ThinkJEPA
A forward-looking direction: combining JEPA latent world models with a semantic "thinking" pathway from vision-language models. Targets long-horizon reasoning and planning.
Core idea
A dual-temporal pathway architecture:
- Dense JEPA branch: densely sampled frames for fine-grained motion and interaction cues
- VLM thinker branch: uniformly sampled frames with larger temporal stride for knowledge-rich semantic guidance (uses Qwen3-VL Thinking)
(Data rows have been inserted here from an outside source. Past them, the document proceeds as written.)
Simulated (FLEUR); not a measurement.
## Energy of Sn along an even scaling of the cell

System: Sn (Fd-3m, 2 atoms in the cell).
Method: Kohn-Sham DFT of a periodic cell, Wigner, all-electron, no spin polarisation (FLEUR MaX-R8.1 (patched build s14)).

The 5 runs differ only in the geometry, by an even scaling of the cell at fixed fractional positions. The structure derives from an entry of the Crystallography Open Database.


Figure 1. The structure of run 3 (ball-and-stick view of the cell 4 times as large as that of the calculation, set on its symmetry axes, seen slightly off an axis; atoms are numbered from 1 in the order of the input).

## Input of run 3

The VLM provides long-horizon context, entity recognition, and general world knowledge that purely visual JEPA predictors lack.
Key contributions
- Dual-temporal perception field sampling: dense sampling for dynamics + sparse sampling for semantics
- Hierarchical pyramid representation extraction: aggregates multi-layer VLM representations into guidance features compatible with latent prediction
- Layer-wise guidance injection: VLM representations are injected into the JEPA predictor at multiple layers
Why not just use VLMs directly?
Three limitations of standalone VLMs for dense prediction:
- Compute-driven sparsity: quadratic attention cost limits frame count
- Language-output bottleneck: continuous interaction states compressed into text-oriented representations
- Data regime mismatch: fine-tuning VLMs on small domain datasets causes catastrophic forgetting
ThinkJEPA avoids these by using the VLM as a guide, not a replacement.
Results
Outperforms both VLM-only baselines and JEPA-predictor baselines on hand-manipulation trajectory prediction. More robust long-horizon rollout behavior.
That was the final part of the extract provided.